This is terribly sad. I met Stephen about 10 years ago or so at a conference at Northwestern. We were both finishing up our grad programs and shared some interests, which led us to exchanging some emails here and there over the next stretch of time. I didn’t know him well but in my dealings with him he was always very kind, funny, warm, and excited to talk philosophy.

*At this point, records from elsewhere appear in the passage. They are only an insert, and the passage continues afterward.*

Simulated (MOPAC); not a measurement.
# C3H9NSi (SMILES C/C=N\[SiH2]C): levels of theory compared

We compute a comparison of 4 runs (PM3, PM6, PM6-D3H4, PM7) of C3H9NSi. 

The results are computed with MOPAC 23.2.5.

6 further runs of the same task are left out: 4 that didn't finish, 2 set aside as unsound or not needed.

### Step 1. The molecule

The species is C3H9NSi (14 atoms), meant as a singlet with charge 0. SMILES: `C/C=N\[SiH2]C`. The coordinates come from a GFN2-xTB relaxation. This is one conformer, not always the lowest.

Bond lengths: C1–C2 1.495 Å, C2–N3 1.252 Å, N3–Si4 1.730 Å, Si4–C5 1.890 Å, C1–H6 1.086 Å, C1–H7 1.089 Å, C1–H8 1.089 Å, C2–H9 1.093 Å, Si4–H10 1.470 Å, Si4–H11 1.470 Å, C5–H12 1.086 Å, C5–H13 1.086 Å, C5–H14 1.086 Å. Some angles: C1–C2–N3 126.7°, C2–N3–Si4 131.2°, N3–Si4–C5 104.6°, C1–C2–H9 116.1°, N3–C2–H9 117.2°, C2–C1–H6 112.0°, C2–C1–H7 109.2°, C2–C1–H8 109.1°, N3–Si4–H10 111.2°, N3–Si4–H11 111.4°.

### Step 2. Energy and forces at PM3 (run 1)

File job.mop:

Condolences to his family, friends, and colleagues.

Alastair Norcross
3 years ago

Terrible news. My deepest condolences to his family, friends, and colleagues. I met Stephen several times at the Rocky Mountain Ethics Congress, where he presented papers on multiple occasions. A terrific philosopher and person.

Jennifer Ann Frey
Jennifer Ann Frey
3 years ago

This is very, very sad and shocking news.

Ted Shear
3 years ago

I’m stunned and deeply saddened to hear this. As suggested in the statement above from the Northwestern Philosophy Department, Stephen was truly a generous philosopher. I’d like to share a story to illustrate this. I met Stephen in 2012 at my first professional conference when I was in my second year of graduate school. While it was a relatively small conference, I felt like a fish out of water and Stephen’s kindness and generousity made an enormous difference. What might have otherwise been a miserable, isolating experience turned out to be exciting and fulfilling–no doubt in virtue Stephen. I only ran into him intermittently at conferences since then, but he always remembered me and made sure to spend time chatting. That said a lot about his character and, indeed, he had an enormous impact on me by making me feel like a member of the community.

Sasha Newton
Sasha Newton
3 years ago

I met Stephen at several conferences and always gravitated towards his open and kind presence (he was often the nicest person in the room). He was smart and accomplished, but also unassuming and modest. I remember feeling so honored when he spent time with me, working through a difficult problem, or discussing something obscure that I had said. Like others here, all of my encounters with him were wonderful. He will never know how much it meant to me that he came to a small talk I gave at Northwestern – that was the last occasion I had to see him. I wish I could tell him about the impact he had. It is so tragic for the philosophy world, and for me, to lose someone so wise. I am so shocked and saddened by this news. My deepest sympathies for his family and closest friends.

Mark van Roojen
Mark van Roojen
3 years ago

This hit me pretty hard yesterday. I’ve known Stephen from various conferences over the past ten-ish years, always having friendly and interesting conversations with him. I remember a comment of his helping me with a paper I presented at a conference and also sitting on the stairs with him in an old Victorian building on the campus at CU during one of the RoME conference receptions. I enjoyed commented on one of his papers at the same conference. A couple of years ago I had occasion to read all of his papers and was thoroughly impressed by their overall quality but also their range and depth. He had done an unusually good job of not letting the pressure to publish in volume cause him to put out work that was not well thought through. I was looking forward to seeing him when we start having conferences again. Now we won’t and it is a real loss to us as people and also to philosophy.

Hille Paakkunainen
3 years ago

Can’t believe it. Like so many others, I knew Stephen from various conferences as a wonderfully smart, funny and warm interlocutor. A great philosopher and a great person to be around. Condolences to his family and friends.

Sarah Jansen
Sarah Jansen
3 years ago

Really upset to hear about this. I was in Steve’s cohort in grad school and always felt so comfortable around him. He was so kind. I don’t know why this seems to always happen to the best of them. I will always remember that night we watched an entire season of “Arrested Development.” I was going through a rough patch in grad school, and that really lifted me up. Steve will be missed.